Program Subjects:
As our program subjects, we selected four failures from Defects4J (a large and popular collection of reproducible real-world failures in Java programs) and two failures from LibRench (a set of real-world client-library project pairs with at least one library upgrade failure).
Table below shows the six selected subjects, together with a short description of each failure. To ensure participants could fully comprehend the code and answer numerous questions within a reasonable time frame of about 30-60 minutes, we shortened and simplified code snippets, preserving the essence of the changes and the failure, while removing implementation details.
Dataset | Sub. ID | Project (Failure ID) | Short Description |
---|---|---|---|
Defects4J | S1 | Commons Chart (8) | Modifying timeZone variable reference |
S2 | Commons Lang (18) | Modifying year format | |
S3 | Commons Math (37) | Deleting conditional calculations | |
S4 | Joda-Time (8) | Modifying arithmetic expression | |
Librench | S5 | JacksonDatabind/OpenAPI | Removing reference shortcut |
S6 | Alibaba-Druid/Dble | Modifying SQL Parsing |
Study Questionnaires:
The questionnaires were created using the Qualtrics – a popular platform that enables the creation and distribution of surveys, and data collection and analysis. Below, we provide two versions of the study questionnaire: “trace first” and “views first,” for each of the six subjects. The structure of the questionnaires is identical across subjects, except for the code views and corresponding textual explanations:
- Subject 1:
- Subject 2:
- Subject 3:
- Subject 4:
- Subject 5:
- Subject 6:
Statistical Tests:
To further support our claim that most developers consider contextual statements necessary, we conducted statistical analyses on the statement rankings provided by 55 participants across six debugging subjects, each evaluated using three code views: DualSlice, InPreSS, and Context (i.e., a DualSlice or InPreSS view augmented with contextual information). Specifically, we applied the following statistical tests:
– Friedman Test: To assess whether there are statistically significant differences in participants’ rankings across the three tools.
– Wilcoxon Signed-Rank Test: As a post-hoc analysis following the Friedman test, to determine which tool pairs differ significantly from each other.
– Kruskal-Wallis Test: To examine whether participant preferences for each tool differ significantly across the six debugging subjects. This test serves as a non-parametric extension of the Mann-Whitney U test for more than two groups.
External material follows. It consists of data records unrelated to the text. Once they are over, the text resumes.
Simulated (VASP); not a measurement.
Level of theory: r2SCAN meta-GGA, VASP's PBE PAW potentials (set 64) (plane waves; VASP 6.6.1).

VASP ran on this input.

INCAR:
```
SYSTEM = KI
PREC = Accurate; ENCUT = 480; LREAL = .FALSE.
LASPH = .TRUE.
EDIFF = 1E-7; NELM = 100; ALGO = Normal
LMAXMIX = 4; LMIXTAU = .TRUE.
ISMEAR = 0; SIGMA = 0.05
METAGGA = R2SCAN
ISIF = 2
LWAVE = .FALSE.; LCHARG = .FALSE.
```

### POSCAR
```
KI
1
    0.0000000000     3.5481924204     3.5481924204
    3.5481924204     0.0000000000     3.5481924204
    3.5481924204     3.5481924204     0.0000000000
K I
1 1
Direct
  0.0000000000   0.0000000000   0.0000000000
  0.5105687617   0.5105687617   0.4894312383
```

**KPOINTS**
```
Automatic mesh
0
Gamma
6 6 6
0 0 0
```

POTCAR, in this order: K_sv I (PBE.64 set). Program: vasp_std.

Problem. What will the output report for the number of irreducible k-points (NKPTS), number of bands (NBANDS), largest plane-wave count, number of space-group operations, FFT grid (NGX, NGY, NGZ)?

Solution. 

These tests help quantify the significance of tool differences and the consistency of preferences across study subjects.
Test for Differences Between Tools:
Test | Comparison | Result Summary |
---|---|---|
Friedman | Dual Slicing vs. InPreSS vs. Context | X²r = 58.0364 (N = 55), p < .00001 → Significant at p < .05 |
Wilcoxon | Dual Slicing vs. InPreSS | z = -0.6074, p = .54186 → Not significant. W = 697.5, Mean Diff = -0.64 |
Dual Slicing vs. Context | z = -5.7184, p < .00001 → Significant. W = 87.5, Mean Diff = 1.36 | |
InPreSS vs. Context | z = -5.932, p < .00001 → Significant. W = 62, Mean Diff = 1.47 |
Compare Rankings Across Subjects:
Test | Comparison | Result Summary |
---|---|---|
Kruskal-Wallis | Dual Slicing across subjects | p = .7918 → Not significant at p < .05 |
InPreSS across subjects | p = .94343 → Not significant at p < .05 | |
Context across subjects | p = .69585 → Not significant at p < .05 |